All That’s Black: Robert Sengstacke Abbot

Robert Sengstacke Abbot, writer, publisher, editor:

“No greater glory, no greater honour, is the lot of man departing than a feeling possessed deep in his heart that the world is a better place for his having lived.”

Born in St. Simmons, Ga, to freed parents, Robert’s father, Thomas Abbott, died while Robert was still a baby. His mother, Flora, met and married John Sengstacke, an American of mixed race who’d come to the US from Germany. Robert, who was a year old at the time Flora met and married John, was given the middle name Sengstacke as a mark of his belonging in the family.

Robert grew up with a family that believed in education, and studied the printing press at Hampton Institute (now University) and went on to earn a law degree from Kent College of Law. Abbott initially tried to set up a law practice, moving to several states, including Indiana and Kansas, before settling in Chicago and founding the Chicago Defender newspaper, with a beginning investment of 25 cents (about 7 dollars in 2019).

He wanted to push for jobs and social justice, encouraging Black people to leave the segregated Jim Crow south and relied heavily on railroad porters to distribute his paper. In 15 years, Robert’s circulation had reached 200,000 people, using the railroad porters exclusively. The Defender became the most widely circulated Black newspaper in the country and is credited with contributing to the Great Migration of Blacks to the northern cities of the United States.

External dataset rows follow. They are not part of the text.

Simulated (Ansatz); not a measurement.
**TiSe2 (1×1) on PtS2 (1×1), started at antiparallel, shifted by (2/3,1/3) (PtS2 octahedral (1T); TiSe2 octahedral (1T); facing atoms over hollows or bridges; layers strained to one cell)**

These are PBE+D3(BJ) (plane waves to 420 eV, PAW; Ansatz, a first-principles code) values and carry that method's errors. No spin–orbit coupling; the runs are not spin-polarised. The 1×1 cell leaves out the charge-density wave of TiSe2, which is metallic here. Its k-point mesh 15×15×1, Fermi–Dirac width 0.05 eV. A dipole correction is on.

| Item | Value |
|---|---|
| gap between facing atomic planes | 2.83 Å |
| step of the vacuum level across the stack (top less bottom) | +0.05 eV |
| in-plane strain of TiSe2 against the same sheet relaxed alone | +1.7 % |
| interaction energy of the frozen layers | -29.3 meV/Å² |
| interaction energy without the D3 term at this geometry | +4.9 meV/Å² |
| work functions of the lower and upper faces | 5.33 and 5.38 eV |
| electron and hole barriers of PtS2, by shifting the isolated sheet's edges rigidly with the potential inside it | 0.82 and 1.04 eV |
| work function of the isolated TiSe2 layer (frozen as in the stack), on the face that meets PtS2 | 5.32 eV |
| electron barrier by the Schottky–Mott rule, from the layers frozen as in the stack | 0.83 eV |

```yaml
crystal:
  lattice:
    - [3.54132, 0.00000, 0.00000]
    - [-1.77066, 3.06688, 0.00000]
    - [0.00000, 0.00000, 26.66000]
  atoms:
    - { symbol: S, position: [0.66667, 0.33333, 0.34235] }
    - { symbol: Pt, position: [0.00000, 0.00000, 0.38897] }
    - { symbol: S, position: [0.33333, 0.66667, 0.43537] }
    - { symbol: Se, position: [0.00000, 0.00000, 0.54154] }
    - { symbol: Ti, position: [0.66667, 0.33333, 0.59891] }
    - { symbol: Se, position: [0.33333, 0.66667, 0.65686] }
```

Its success resulted in Abbott becoming one of the first self-made millionaires of African-American descent. The Defender told stories of earlier migrants to the North, giving hope to disenfranchised and oppressed people in the South of other ways to live. Abbott, through his writings in the Chicago Defender, expressed those stories and encouraged people to leave the South for the North. The Chicago Defender not only encouraged people to migrate north for a better life but to fight for their rights once they got there. The slogan of the paper and the first goal was “American race prejudice must be destroyed”.

Without Abbott’s creative vision and drive, many of the Black publications of today—such as Ebony, Essence, Black Enterprise, and Upscale—wouldn’t exist.